Summary: Knowing when, how and how long to wait on God is often a difficult thing. Working for God makes the waiting go faster.
Psalm 130 / Waiting
Intro: A farmer once took a trucking company to court seeking reimbursement for damages suffered when his vehicle was hit by an 18-wheeler injuring himself and his mule, Bessie. Under cross-examination the lawyer for the defense said, “Did you or did you not tell the highway patrolman at the scene of the accident that you were fine?” --- “Well, yes; but . . .” --- The judge ordered the farmer to finish his statement. --- “The patrolman came on the scene and he could hear Bessie moaning and groaning so he went over to her, looked at her, took our his gun and shot Bessie right between the eyes. He then came across the road with his gun in his hand, looked at me and said, “Your mule was in such bad shape I hat to shoot her. How are you feeling?” “It was then that I said, “I’m fine!”

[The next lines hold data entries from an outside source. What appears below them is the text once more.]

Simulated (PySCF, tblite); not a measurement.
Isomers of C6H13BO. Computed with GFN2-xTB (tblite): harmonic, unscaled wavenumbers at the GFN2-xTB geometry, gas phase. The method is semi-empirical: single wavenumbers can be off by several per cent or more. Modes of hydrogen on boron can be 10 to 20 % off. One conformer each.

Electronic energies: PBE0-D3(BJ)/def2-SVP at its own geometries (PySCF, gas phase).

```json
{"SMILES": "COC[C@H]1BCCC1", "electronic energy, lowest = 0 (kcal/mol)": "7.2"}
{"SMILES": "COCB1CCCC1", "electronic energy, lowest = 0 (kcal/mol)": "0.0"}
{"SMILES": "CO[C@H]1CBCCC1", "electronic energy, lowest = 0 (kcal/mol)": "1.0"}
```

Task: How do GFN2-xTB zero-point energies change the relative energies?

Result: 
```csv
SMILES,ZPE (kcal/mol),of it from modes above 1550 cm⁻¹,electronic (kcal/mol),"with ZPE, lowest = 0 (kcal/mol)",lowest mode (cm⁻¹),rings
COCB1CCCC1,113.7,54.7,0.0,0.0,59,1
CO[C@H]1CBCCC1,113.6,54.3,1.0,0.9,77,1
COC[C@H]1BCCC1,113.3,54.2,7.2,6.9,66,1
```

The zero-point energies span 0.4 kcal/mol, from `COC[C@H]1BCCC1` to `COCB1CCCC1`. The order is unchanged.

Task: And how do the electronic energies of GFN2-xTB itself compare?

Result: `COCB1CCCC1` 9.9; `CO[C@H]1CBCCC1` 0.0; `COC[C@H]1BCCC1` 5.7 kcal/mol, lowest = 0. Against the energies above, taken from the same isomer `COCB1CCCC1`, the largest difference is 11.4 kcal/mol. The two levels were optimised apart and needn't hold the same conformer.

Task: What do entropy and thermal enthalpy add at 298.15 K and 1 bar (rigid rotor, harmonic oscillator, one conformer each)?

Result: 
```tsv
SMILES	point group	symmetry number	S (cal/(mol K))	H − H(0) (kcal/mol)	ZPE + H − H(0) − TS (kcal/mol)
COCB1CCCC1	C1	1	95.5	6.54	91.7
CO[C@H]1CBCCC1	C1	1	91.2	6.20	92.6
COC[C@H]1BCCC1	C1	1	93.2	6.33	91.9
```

I. Many times we are asked how we are doing and our answer is “I’m fine!” When in reality we are not fine. The author of Psalm 130 was willing to admit that things were not fine.
A. “Out of the depths I cry to you, O Lord; O Lord, hear my voice.” The instinct of most Christians is to pray when life gets hard.
B. DEPTHS in Hebrew refers to the depths of the sea, the watery chaos of life. (DE PROFUNDIS / Ma’amaqqim) the chaotic forces that confront human life with destruction, devastation, and death and are regularly symbolized by water.
C. On September 25, 2005 our lives and the lives of thousands of others would be changed forever. Hurricane Rita rolled across the little town where we lived. We heard reports that there was a 10-foot serge of water that swept across our little city. Our house was located 13 feet above sea level which meant we might have as much as 7 feet of water in our house. Nearly 4 weeks later we were allowed back home not knowing what, if anything, we would find. The waiting and not knowing were the worst! Anyone is similar circumstances can relate well with this Psalm and its writer.
II. Just as the Psalmist declares the commonality of his predicament, so we could identify with others. Vss. 5 “I wait for the Lord, my soul waits, and in his word I put my hope.”
A. In the midst of trouble whether self-imposed or inflicted by others, the faithful wait.
B. In the Psalms, the Hebrew verbs for “to wait” and “to hope” are rough synonyms. They are used to speak of trust as an activity that must and does reckon with time, a stance of enduring the present in anticipation for the future. The faithful life inevitably involves waiting upon the Lord and hoping in God’s word because God’s power is made perfect in weakness.
C. We are caught between the “now and the not yet.” We are to be rooted in God’s word so that confidence in his promises will sustain us for the pilgrimage of life.
III. VSS. 6 “My soul waits for the Lord more than watchmen wait for the morning . . .” God has not, and will not fail us!
A. When I was in college, I worked for a steel-producing company. I hated working from midnight until 8 am. I knew each night as I went to work that the daylight would surely come and many times that was the only thing that got me through the night. My desk was situated so that I could see the first rays of sunlight as they began to break into the darkness of night. It was then that I knew I had survived another night and would soon be going home for some rest.